Question

In a class of 60 students, 30 opted for NCC, 32 opted for NSS and 24 opted for both NCC and NSS. If one of these students is selected at random, find the probability that
(1) The student opted for NCC or NSS
(2) The student has opted neither NCC nor NSS
(3) The student has opted NSS but not NCC

Answer 1

Hint – This type of question comes in probability. In this question, firstly we see the formula of probability. Probability is a type of ratio where we compare how many times an outcome can occur compared to all possible outcomes, i.e. probability = the no of wanted outcomes/ the no of possible outcomes. The analysis of events governed by probability is called statistics.

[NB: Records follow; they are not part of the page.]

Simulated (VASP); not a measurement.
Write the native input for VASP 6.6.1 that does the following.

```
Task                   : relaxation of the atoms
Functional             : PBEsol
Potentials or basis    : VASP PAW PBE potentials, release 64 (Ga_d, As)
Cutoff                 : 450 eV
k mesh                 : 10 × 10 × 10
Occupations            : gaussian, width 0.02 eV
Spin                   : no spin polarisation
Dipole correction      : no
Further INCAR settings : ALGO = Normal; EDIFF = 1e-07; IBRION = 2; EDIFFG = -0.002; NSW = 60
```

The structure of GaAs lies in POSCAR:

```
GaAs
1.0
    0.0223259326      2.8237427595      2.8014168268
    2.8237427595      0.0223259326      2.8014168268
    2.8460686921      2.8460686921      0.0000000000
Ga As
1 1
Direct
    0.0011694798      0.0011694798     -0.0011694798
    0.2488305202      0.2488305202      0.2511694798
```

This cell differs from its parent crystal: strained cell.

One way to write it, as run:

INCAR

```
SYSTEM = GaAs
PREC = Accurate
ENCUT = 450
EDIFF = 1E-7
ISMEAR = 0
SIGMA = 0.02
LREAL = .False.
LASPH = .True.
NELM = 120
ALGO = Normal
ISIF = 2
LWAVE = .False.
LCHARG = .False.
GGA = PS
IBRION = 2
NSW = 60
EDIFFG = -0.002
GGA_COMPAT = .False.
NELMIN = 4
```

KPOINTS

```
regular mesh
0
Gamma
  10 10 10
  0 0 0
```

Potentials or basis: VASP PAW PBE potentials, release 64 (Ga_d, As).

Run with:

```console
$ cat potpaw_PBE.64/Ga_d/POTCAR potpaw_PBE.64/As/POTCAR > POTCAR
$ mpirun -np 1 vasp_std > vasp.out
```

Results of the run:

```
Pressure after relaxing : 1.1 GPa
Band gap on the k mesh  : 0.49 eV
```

Complete step-by-step answer:
In this question, it is given that;
Possible no of outcomes is 60.
Let A be the event in which the selected student has opted for NCC and B be the event in which the selected student has opted for NSS.
 Number of student who have opted for NCC=30
                         $\therefore P\left( A \right) = \dfrac{{30}}{{60}} = \dfrac{1}{2}$
Also Number of student who have opted for NSS=32
                         $\therefore P\left( B \right) = \dfrac{{32}}{{60}} = \dfrac{8}{{15}}$
 Number of student who have opted for both NCC and NSS=24
                         $\therefore P\left( {{\text{A and B}}} \right) = \dfrac{{24}}{{60}} = \dfrac{2}{5}$
          (1) $P\left( {{\text{A }} \cup {\text{ B}}} \right) = P\left( A \right) + P\left( B \right) - P\left( {A \cap B} \right)$
                         $\therefore P\left( {A \cup B} \right) = \dfrac{1}{2} + \dfrac{8}{{15}} - \dfrac{2}{5}$
                                                   $
   = \dfrac{{15 + 16 - 12}}{{30}} \\
   = \dfrac{{19}}{{30}} \\
 $
Thus, the probability that the selected student has opted for NCC or NSS is$\dfrac{{19}}{{30}}$.

                              DEMORGAN’S LAW says:
                       $\left[ {P\left( {A' \cap B'} \right) = P\left( {A \cup B} \right)'} \right]$
              i.e. $P\left( {A'andB'} \right)$$ = P\left( {AorB} \right)'$
                         $P\left( {A \cup B} \right)' = 1 - P\left( {A \cup B} \right)$
                                              $
   = 1 - \dfrac{{19}}{{30}} \\
   = \dfrac{{11}}{{30}} \\
 $
Thus, the probability that the selected student has opted for neither NCC nor NSS is$\dfrac{{11}}{{30}}$.
(3) Number of student who have opted for NSS but not NCC is$32 - 24 = 8$
So, the probability that the selected student has opted for NSS but not NCC $ = \dfrac{8}{{60}}$$ = \dfrac{2}{{15}}$

Note – The probability of an event is a number between 0 and 1, where 0 indicates impossible event and 1 indicates certainty event. some examples of possible and impossible events, if a coin tosses no of two head comes event is $\dfrac{0}{2} = 0$ i.e. impossible event and no of event comes a head or a tell is$\dfrac{1}{2} + \dfrac{1}{2} = 1$ i.e. possible event.